The past week has been quite an exciting one for astronomy and the scientific community in general. We already knew a part of the story; indeed I mentioned it in a previous post (7Oct17). As a reminder, back on the 17th of August this year the LIGO gravity wave observatories in Hertford Oregon and Livingston Louisiana along with the new Virgo detector in Italy announced that they had made the third ever detection of gravity waves. We now know however, that was just the start of the story.
You see, even as the detectors at LIGO and Virgo were gathering their measurements, in orbit above the Earth the Fermi Gamma Ray Space Telescope was also busy detecting a Gamma Ray Burst, a short sharp pulse of gamma rays that occurs about once a day somewhere in the Universe. Gamma ray bursts are known to be amongst the powerful events ever seen.
Could these two completely different instruments have detected the same event, and if so could other astronomers with other telescopes also observe the event?
Boy did they. Within literally seconds emails were being sent out to astronomers around the world giving the approximate location of the event, a small region in the constellation of Hydra. As quickly as possible other astronomers were using their instruments see what they could find.
It was the Swope telescope at Cerro Las Campanas observatory in Chile that succeeded in finding the exact location, inside the galaxy NGC 4993 at a distance of about 130 million light years. Within hours four more telescopes were also making observations and by the next day the Chandra X-ray Space telescope, the Swift Ultra Violet Space telescope along with the Very Large Array Radio telescope in New Mexico had joined in.
The image below is the event as seen by the Dark Energy Camera at the Cerro Tololo Interamerican Observatory, also in Chile. The picture on the right shows the area of the sky before the event while the picture on the left shows a tiny new dot above the bright object in the center. That small dot is the source of the gravity waves and gamma ray burst.
The event, which has been given the names GW170817 for the gravity wave observation and GRB170817A for the gamma ray burst, has become one of the most studied phenomenons in the history of science. A compendium paper of all of the observations has been submitted to ‘The Astrophysics Journal’ with 4,500 listed authors from 910 institutions. That’s about one third of all professional astronomers in the world.
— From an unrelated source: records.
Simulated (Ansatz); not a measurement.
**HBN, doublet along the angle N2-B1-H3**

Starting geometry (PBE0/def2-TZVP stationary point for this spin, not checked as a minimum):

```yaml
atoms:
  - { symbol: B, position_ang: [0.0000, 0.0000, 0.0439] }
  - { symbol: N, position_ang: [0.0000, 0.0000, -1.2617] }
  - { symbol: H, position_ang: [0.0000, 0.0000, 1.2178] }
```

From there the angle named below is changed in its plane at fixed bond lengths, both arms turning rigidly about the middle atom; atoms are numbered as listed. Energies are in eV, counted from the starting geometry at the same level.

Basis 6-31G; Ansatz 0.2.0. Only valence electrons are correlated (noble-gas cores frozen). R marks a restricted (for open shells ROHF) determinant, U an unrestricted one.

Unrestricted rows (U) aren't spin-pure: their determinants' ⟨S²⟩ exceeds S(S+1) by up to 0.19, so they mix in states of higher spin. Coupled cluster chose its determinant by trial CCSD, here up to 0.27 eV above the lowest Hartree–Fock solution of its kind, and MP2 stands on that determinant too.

So what was the event, and what did we learn for it. First of all the observations are consistent with our theories about the merger of two neutron stars into either a larger neutron star or more likely a black hole. And as for what we learned, it’s a little too soon to tell but the fact that our theories were so close indicates that we are making great progress in our understanding of some of the rarest and most powerful events in the Universe. The image below shows an artist’s representation of a neutron star merger.
In some ways however, the most impressive thing about the observations of 17August is that the new gravity wave detectors have now been integrated into an ever growing network of astronomical observatories. This network has been developed over the last ten years or so and uses the Internet to maintain instantaneous cooperation between some of the most advanced instruments ever developed. In this way astronomers around the world are ready at a moment’s notice to swing into action to study the most powerful and transient events in the Universe.
All of the papers written thus far have been from observing astronomers; the theoreticians haven’t had the time to study the data. When they do they’ll refine their models and make new predictions. Based on those predictions the observatories will have a better idea of what to look for the next time.
This is how we progress, getting closer to the truth with each event we study. The gravity wave observatories are a new way of looking at the Universe and so far it appears that we’re going to be learning a lot from them.